Wednesday, September 10, 2008

Letting Go



I have come to realize in the last months that there is a theme that keeps reoccurring in my life and that is LETTING GO of things that I have no control over. I also realize that I am terrible at it and wonder why I am continually being called to give up the things that I care about the most. Maybe it is because I put them above taking care of myself and my relationship with my father that will never end. Maybe this is all to help me learn even more every day how much that I cannot do anything by myself but it is through God's grace that I am able to do anything. This is still something that I have to work on and at times letting go is a struggle because it means that I am not in control and I have to surrender.
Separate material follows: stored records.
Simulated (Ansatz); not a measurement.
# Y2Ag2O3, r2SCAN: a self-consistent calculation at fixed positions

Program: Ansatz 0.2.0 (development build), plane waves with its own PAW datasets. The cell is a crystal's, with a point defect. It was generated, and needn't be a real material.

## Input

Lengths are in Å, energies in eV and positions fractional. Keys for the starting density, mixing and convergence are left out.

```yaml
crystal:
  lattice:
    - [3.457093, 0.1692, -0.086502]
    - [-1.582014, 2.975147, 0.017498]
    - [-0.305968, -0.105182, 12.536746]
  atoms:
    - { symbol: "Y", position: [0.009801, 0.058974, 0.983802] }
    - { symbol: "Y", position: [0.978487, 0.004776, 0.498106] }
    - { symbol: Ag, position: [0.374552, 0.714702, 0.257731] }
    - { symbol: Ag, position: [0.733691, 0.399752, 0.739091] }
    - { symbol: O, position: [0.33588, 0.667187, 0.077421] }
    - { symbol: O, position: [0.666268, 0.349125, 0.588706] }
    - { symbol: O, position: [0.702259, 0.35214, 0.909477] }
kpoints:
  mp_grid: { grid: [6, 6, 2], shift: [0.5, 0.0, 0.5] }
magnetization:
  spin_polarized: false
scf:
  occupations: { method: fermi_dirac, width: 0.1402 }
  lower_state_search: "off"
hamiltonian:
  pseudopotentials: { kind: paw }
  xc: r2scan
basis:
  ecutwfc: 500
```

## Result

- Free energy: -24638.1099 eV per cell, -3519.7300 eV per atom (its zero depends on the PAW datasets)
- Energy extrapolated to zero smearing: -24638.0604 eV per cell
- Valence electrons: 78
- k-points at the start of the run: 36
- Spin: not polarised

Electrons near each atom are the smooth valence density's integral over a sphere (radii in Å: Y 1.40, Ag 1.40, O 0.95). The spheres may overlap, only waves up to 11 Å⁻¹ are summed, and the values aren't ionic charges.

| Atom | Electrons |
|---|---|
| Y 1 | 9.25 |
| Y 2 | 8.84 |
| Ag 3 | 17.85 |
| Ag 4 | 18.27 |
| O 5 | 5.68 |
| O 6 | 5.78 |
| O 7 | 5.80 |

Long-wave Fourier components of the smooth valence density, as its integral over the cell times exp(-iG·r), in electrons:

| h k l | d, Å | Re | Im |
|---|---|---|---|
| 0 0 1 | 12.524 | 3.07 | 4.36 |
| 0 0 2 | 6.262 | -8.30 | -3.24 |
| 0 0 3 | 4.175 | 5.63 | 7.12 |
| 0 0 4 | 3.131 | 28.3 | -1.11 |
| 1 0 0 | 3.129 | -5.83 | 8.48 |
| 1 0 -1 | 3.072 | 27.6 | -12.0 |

here is a poem that I saw...


To let go does not mean to stop caring,
it means I can't do it for someone else.
To let go is not to cut myself off,
it's the realization I can't control another.
To let go is not to enable,
but allow learning from natural consequences.
To let go is to admit powerlessness, which means
the outcome is not in my hands.
To let go is not to try to change or blame another,
it's to make the most of myself.
To let go is not to care for,
but to care about.
To let go is not to fix,
but to be supportive.
To let go is not to judge,
but to allow another to be a human being.
To let go is not to be in the middle arranging all the outcomes,
but to allow others to affect their destinies.
To let go is not to be protective,
it's to permit another to face reality.
To let go is not to deny,
but to accept.
To let go is not to adjust everything to my desires,
but to take each day as it comes and cherish myself in it.
To let go is not to regret the past,
but to grow and live for the future.
To let go is to fear less and love more
because: The time to love is short

I am so thankful everyday for God's promise that he will never leave me!!